So, I went there for a free-of-charge gym session. The first time was a real struggle. I hated it. I came back tired and annoyed.
After two days, I got back. I won’t lie, I did not enjoy that day either. Yet, I felt better afterward.
I felt like I have accomplished something. The same happened the next week. Since then, I go to the gym regularly.
Maybe the biggest motivational thing about the gym right now, for me at least, is that I sleep like a dumb baby every single night! And maybe that’s your call to go there too! Hit it up, buddy!
Where’s that misconception about Procrastination though?
We have this common misconception that motivation derives from passively consuming a motivational video or reading an inspirational book. Indeed that might be helpful. Yet, active inspiration can be a far more powerful motivator.
Most people approach motivation as if it’s the prime mover! Motivation comes first, and second, follows taking an action. Finally, more motivation to get more things done… But that’s not how it works, luckily!
Here is how motivation really works: first comes action, which leads to motivation. Then with progress, the level of motivation increases.
You need to stop saying: “I need the motivation to get started!”
Instead, start saying: “I need to start acting in order to get motivated!”
Getting started, even in very small steps, is a type of active inspiration that naturally produces momentum.
Nearly all of the difficulties in a task are at the beginning. After you start, progress takes place more naturally.
Motivation VS Procrastination: Understanding Procrastination & Lack of Motivation
As we have discussed earlier, procrastination is literally an opportunity’s assassin.
But what is procrastination in a little more scientific sense?
Well, Science explains that procrastination is a struggle sparked between two sections of the brain. The first is the limbic system (the unconscious and emotional part), and the prefrontal cortex (the conscious and rational part).
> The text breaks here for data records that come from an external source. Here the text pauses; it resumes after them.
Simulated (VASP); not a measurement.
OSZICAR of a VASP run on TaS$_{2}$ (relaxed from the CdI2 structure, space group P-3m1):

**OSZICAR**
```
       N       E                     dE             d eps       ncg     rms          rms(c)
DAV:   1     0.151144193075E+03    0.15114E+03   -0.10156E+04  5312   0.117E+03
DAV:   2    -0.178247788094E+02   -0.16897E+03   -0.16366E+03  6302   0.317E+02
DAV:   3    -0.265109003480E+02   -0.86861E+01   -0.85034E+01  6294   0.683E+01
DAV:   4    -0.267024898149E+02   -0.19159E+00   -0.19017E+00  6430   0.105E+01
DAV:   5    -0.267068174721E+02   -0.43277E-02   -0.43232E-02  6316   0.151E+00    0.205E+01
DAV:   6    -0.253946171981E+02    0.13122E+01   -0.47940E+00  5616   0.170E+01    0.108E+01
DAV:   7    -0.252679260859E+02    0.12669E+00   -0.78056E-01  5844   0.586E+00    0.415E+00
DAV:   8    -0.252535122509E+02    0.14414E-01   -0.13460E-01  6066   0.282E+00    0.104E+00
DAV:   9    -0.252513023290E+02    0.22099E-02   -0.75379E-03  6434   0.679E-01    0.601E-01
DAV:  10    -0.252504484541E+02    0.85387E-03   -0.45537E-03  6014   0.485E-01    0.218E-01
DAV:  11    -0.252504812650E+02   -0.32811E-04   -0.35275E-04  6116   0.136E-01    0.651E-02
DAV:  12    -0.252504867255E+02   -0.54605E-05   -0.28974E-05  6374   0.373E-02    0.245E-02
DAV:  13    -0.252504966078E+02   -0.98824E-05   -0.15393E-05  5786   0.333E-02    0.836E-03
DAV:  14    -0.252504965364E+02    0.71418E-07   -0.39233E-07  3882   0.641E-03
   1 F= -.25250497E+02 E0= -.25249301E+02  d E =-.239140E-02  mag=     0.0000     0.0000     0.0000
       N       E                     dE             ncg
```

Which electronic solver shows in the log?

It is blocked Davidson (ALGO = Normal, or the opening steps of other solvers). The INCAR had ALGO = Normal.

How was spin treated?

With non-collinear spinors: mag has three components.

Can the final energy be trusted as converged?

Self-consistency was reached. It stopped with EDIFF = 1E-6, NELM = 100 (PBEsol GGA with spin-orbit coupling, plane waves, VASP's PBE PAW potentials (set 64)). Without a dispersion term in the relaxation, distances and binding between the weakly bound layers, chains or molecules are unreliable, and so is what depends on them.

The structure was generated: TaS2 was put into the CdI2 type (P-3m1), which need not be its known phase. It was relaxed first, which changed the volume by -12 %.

Procrastination comes as a human defense mechanism. It’s one of the ways to push away any stress or anxiety arising actions. Thus, procrastination is actually a habit!
And behaviourists know that habits have three components that make them a habit.
- The first component is a trigger. I.e, for procrastination, the trigger is most of the time stress.
- Then there comes a repetitive pattern. And in our case, the pattern might (must) be doing something important, something that you are afraid and unable to do….
- Finally, you have a reward component, which means that you get a little stress relief for some time by avoiding unpleasant tasks.
But, guess what? This type of stress relief is ephemeral. It quickly goes away and leaves you with more doubts, stress, anxiety, and severe lack of motivation!
No matter what you’re expecting to achieve, if you’re demotivated to do it, it’s because you’re not taking action! And if you’re not taking action, it’s probably because you’re anxious about the size of the task you’ve got in front of you.
As I have already said earlier, it is a vicious cycle. And the only way to break it is to start acting.
Procrastination comes from waiting for motivation.
But how can one overcome procrastination and lack of motivation? What Causes Procrastination?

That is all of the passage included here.